Entrepreneurs are gardeners who plant innovations in the economy. The growth and flowering of these innovations attract bees—scientists and engineers—and advance their skills, pushing them toward new techniques, discoveries, and careers. Subsequent entrepreneurs work on a richer landscape, and a virtuous cycle sets in. Through either innovations or competition, entrepreneurs empower the average person economically, leading to tax revenues for governments. Over time, an interlocking economic arrangement among entrepreneurs, citizens, and governments emerges that hosts scientists and engineers.

Every population has entrepreneurs who push forward to the extent possible. The tragedy of the past 70 years has been state bureaucracies impeding this natural push. This push can also be misdirected. In the 1960s, South Asian and African governments invested in universities to train students in science and engineering. These efforts did not lead to economic vibrancy, but instead came with state-dominated economies that suppressed commerce and entrepreneurship and kept citizens economically weak. Science and engineering bees flew to blooming Western commercial flowers. Today, about 70% of African-born immigrants to North America have a university education.

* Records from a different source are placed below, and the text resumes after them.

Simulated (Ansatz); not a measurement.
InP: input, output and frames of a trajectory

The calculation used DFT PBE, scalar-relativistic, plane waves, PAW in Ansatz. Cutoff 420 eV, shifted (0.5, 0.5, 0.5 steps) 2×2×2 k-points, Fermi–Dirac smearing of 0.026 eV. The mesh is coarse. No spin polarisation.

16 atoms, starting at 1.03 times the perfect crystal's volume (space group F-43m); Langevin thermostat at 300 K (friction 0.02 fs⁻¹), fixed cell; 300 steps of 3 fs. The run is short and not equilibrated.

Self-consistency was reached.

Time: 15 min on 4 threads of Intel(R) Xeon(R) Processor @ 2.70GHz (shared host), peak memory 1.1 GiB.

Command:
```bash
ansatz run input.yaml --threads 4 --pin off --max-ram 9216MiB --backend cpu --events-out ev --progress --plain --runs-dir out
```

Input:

Fortunately, entrepreneurs don't just plant; they also transplant. A prominent example is mobile technology, which serves average citizens and has spurred thousands to study associated science and engineering. This market directly paved the way for another layer of ventures for the efficient movement of money, people, goods, and market information. These ventures are now giving rise to new industrial organizations, potentially affecting science and engineering and political economies positively.

How can entrepreneurship be promoted in low-income countries? To start, it must be seen as a natural force that enriches many—citizens, authorities, scientists, engineers, and other entrepreneurs. Because they generally recognize people as their source of sustenance, entrepreneurs direct scientists and engineers toward human needs and aspirations. Scientists and engineers then confront physical realities in new ways and advance their disciplines. A virtuous cycle ensues, multiplying knowledge and choices in terms of products, jobs, and careers. The best place to start is by introducing entrepreneurship training that includes courses in basic business education, the history of Western economic progress, recent entrepreneurial achievements in China and East Asia, discussions with successful entrepreneurs from high- and low-income countries, analysis of successful entrepreneurial trajectories, and competition among students on their ideas. Governments can improve regulations, establish equity and credit funds, and provide national recognition to successful entrepreneurs. Universities can galvanize and bridge these efforts.

Scientists and engineers solve important problems. However, entrepreneurs identify what is important, in terms of relevance to people and economic sustainability. In countries where economic resources are limited, it is the gardeners—focused on what will take root—who can entice, nurture, and direct the bees.